The Strangest Sports Stories In History

The Strangest Sports Stories In History

Khalid Elhassan - June 14, 2023

The Strangest Sports Stories In History
Abner Doubleday has long been associated with baseball. Amazon

The General Credited With Inventing America’s Favorite Pastime

Baseball has often been ascribed to Abner Doubleday, an Army officer who fired the first shot in defense of Fort Sumter at the start of the US Civil War. He became a Union Army general, and played a pivotal role in the Battle of Gettysburg. On the civilian side of the ledger, he secured a patent on the San Francisco cable car railway that runs to this day. He is best known, however for his links to baseball, and was credited for many years with inventing the sport in the 1830s. Doubleday was born in 1819 in New York, to a family of warriors. His father fought in the War of 1812, and his paternal grandfather fought in Patriot ranks in the Revolutionary War. His maternal grandparent had been a messenger for George Washington, and at least one of his great grandparents had been a Minuteman.
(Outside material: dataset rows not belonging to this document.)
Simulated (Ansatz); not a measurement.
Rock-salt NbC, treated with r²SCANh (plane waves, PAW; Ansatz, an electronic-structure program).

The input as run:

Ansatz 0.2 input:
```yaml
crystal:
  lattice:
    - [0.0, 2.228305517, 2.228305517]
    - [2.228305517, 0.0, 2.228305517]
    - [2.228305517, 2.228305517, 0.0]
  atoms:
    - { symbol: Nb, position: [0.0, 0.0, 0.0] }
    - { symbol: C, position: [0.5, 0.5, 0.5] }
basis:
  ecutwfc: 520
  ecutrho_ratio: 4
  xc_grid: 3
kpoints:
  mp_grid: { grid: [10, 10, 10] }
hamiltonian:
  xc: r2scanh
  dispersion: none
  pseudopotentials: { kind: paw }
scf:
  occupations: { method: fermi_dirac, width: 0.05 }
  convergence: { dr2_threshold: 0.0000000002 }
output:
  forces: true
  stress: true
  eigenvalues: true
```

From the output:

Doubleday was accepted into West Point in 1838, graduated four years later, and was commissioned as an artillery officer. He fought in the Mexican War, 1846 to 1848, and in the Seminole Wars, 1856 to 1858. In 1861, he was second in command in the federal garrison at Fort Sumter when it was fired upon by Rebels to start off the Civil War. He personally aimed the first cannon that returned fire, and forever after credited himself with firing the war’s first shot in defense of the Union. After the Sumter garrison capitulated and vacated the fort, Doubleday served in the artillery of the Army of the Potomac. By the time of the Second Battle of Bull Run, he commanded a brigade.